A Comprehensive Guide to Extracting Data from MySQL Using Singer ETL

Photo by Carlos Muza on Unsplash

A Comprehensive Guide to Extracting Data from MySQL Using Singer ETL

Singer ETL

A Comprehensive Guide to Extracting Data from MySQL Using Singer ETL

In this guide, we'll walk through the process of extracting data from MySQL using tap-mysql and loading it into target-jsonl. This seamless process ensures efficient data transfer while maintaining integrity.

Step 1: Enable Python Virtual Environment (venv)

Even without administrative access, you can set up a Python virtual environment. Here's how:

  • Create a new virtual environment:

      python3 -m venv <file_name>
    
  • Navigate to the Script Directory within the created file and activate the virtual environment:

      .\activate.bat
    

Now, your virtual environment is active and ready for use.

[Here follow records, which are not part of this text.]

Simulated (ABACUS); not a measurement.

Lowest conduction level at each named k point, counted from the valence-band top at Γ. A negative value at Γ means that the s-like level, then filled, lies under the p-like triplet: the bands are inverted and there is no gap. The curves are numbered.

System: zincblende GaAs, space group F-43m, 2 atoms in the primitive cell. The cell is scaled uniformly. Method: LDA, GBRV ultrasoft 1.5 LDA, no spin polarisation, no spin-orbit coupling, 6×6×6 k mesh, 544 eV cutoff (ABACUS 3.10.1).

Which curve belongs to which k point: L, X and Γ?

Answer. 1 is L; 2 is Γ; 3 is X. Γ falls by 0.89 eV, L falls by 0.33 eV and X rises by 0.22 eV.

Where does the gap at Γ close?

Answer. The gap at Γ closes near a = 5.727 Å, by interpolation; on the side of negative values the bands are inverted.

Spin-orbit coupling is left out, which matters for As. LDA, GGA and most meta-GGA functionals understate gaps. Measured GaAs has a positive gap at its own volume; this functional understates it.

Step 2: Install tap-mysql and target-jsonl

Utilize pip to install the necessary packages:

pip install tap-mysql target-jsonl

Step 3: Prepare Configuration Files

tap-mysql requires two input files: config.json and properties.json.

config.json:

{
    "host": "127.0.0.1",
    "port": "3306",
    "user": "root",
    "password": "root"
}

properties.json:

{
    "streams": [
        {
            "tap_stream_id": "sakila-actor_info",
            "table_name": "actor_info",
            "schema": {
                "properties": {
                    "actor_id": {
                        "inclusion": "available",
                        "minimum": 0,
                        "maximum": 65535,
                        "type": [
                            "null",
                            "integer"
                        ]
                    },
                    "first_name": {
                        "inclusion": "available",
                        "maxLength": 45,
                        "type": [
                            "null",
                            "string"
                        ]
                    },
                    "last_name": {
                        "inclusion": "available",
                        "maxLength": 45,
                        "type": [
                            "null",
                            "string"
                        ]
                    },
                    "film_info": {
                        "inclusion": "available",
                        "maxLength": 65535,
                        "type": [
                            "null",
                            "string"
                        ]
                    }
                },
                "type": "object"
            },
            "stream": "actor_info",
            "metadata": [
                {
                    "breadcrumb": [],
                    "metadata": {
                        "selected": true,
                        "replication-method": "FULL_TABLE",
                        "selected-by-default": false,
                        "database-name": "sakila",
                        "is-view": true
                    }
                },
                {
                    "breadcrumb": [
                        "properties",
                        "actor_id"
                    ],
                    "metadata": {
                        "selected-by-default": true,
                        "sql-datatype": "smallint unsigned"
                    }
                },
                {
                    "breadcrumb": [
                        "properties",
                        "first_name"
                    ],
                    "metadata": {
                        "selected-by-default": true,
                        "sql-datatype": "varchar(45)"
                    }
                },
                {
                    "breadcrumb": [
                        "properties",
                        "last_name"
                    ],
                    "metadata": {
                        "selected-by-default": true,
                        "sql-datatype": "varchar(45)"
                    }
                },
                {
                    "breadcrumb": [
                        "properties",
                        "film_info"
                    ],
                    "metadata": {
                        "selected-by-default": true,
                        "sql-datatype": "text"
                    }
                }
            ]
        }
    ]
}

Step 4: Generate properties.json

Execute the following command in discover mode to generate catalog.json:

tap-mysql --config config.json --discover > catalog.json

After running the command to generate catalog.json, locate the JSON content of the desired table and copy it into a new file named selected_table.json.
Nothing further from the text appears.